On a sunny Thursday afternoon at Waiʻanae High School, a handful of students listened intently as University of Hawaiʻi–West Oʻahu Associate Professor Kealani Cook talked about aboriginal peoples as part of their History 151 class. The students were earning college credits as part of the growing Early College Program in Hawaiʻi.

Early College is an important way for students from across the state to get a head start by earning college credits for courses taken while still in high school. Increasing numbers of Hawaiʻi high school students are utilizing Early College and other dual-credit programs.

Waiʻanae High School student Jeffrey Jones, Jr. said, “Early college is a really good opportunity for both me and my classmates. It gives us a feel for what we are going to get when we become college students.”

Hawaiʻi P-20 Partnerships for Education, an organization that works on programs and policy to strengthen the pipeline from early childhood through post-secondary education, recently released a report that shows a growing number of Hawaiʻi’s public high school students are taking college-level courses and earning dual credits—for both high school and college—before they graduate.

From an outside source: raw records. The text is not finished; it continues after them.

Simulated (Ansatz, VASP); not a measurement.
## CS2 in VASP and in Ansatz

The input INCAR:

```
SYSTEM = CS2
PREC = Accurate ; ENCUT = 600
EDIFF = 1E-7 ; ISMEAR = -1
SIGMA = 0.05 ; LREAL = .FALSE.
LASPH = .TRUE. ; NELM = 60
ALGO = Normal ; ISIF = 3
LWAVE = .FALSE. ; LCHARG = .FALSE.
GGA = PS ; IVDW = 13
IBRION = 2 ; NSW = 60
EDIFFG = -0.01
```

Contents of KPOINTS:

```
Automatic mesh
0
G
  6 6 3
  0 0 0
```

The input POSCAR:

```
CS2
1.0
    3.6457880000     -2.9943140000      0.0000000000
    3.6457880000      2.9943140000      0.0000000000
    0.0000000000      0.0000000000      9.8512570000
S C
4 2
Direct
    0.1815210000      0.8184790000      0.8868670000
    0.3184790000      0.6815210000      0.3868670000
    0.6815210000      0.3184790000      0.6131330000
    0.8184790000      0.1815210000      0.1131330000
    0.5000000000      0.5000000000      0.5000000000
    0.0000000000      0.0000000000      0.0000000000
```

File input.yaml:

Up to 10 percent of the class of 2015 statewide earned college credits from the University of Hawaiʻi while attending high school, up four percent from the class of 2013.

“The momentum around the dual credit and early college initiatives is incredible, and the increase in dual credit completion by high school students is evidence of the strong partnership between the Hawaiʻi Department of Education and UH,” said Karen Lee, executive director of Hawaiʻi P-20 Partnerships for Education. “We are starting to see the results of this program in the college enrollment rates and preparation for college-level courses by our students who participated.”

The increase in dual-credit participation and college-level preparation is a boost toward achieving Hawaiʻi’s 55 by ’25 education goal of 55 percent of working age adults holding a 2- or 4-year college degree by 2025.

Associate Professor Kealani Cook

West Oʻahu Associate Professor Kealani Cook

“The reason why we’re really pushing this is because many national reports are showing in Hawaiʻi more jobs are requiring post-secondary education,” said Lee. “So something beyond high school in order for students to get a living wage job.”

Research shows that participation in college-level coursework during high school can increase students’ exposure and aspirations for postsecondary success. High school students who graduate with college credits are more likely to enroll, persist and succeed in higher education.

Czarina Galario, a Waipahu High School student said, “Waipahu High School is offering it to us for free. I know other schools don’t have it so we might as well take advantage of it, because it’s dual credits for high school and for college.”